Vodafone Group provided some details of its operations in the quarter to 30 June 2011, with total reported revenue increasing by 3.5 percent to £11.66 billion, and service revenue rising by 2.6 percent to £10.86 billion. As could be expected, the company saw a mixed performance across its various markets, with strong organic service revenue growth in Turkey (32.1 percent), India (16.8 percent) and Africa (Vodacom, 7.8 percent). Its UK (1.7 percent) and German (0.2 percent) performances were described as “resilient.” Conditions in southern Europe remain “challenging,” with organic service revenue decreases of 9.9 percent in Spain and 1.5 percent in Italy due to price reductions. Also noted was a revenue decrease at Australian affiliate Vodafone Hutchison Australia, resulting from well-documented “network difficulties” at this business. 

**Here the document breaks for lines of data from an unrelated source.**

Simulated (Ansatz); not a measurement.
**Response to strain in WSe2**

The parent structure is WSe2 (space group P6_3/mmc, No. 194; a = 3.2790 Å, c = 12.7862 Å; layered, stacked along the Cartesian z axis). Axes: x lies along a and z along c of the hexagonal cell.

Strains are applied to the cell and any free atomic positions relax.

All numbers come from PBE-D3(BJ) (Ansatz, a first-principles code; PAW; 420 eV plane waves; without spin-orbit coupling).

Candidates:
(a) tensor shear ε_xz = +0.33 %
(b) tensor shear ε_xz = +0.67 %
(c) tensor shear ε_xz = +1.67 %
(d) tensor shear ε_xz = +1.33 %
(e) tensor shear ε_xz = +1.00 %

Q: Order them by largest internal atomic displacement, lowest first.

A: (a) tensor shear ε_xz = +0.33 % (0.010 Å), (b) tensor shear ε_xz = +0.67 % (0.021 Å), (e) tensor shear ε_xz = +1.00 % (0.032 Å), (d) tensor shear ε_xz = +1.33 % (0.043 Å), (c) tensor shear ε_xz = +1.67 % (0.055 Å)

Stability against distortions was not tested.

Vodafone said that group data revenue increased by 24.5 percent in organic terms to £1.5 billion, and now represents 13.7 percent of its service revenue. European smartphone penetration was 19.5 percent, compared with 13.6 percent in Q1 fiscal 2011. On a Group level, capital expenditure of £1.2 billion was £0.2 billion higher primarily due to LTE investments in Germany and network enhancements at Vodacom. During the period, Vodafone reduced its net debt, following the receipt of £6.8 billion from its disposal of its stake in French operator SFR. It is 10 percent of the way through a £4 billion share buyback. During the period, it announced the sale of its holding in Polish operator Polkomtel, and agreed terms to buy a further 33 percent stake in Indian subsidiary Vodafone Essar.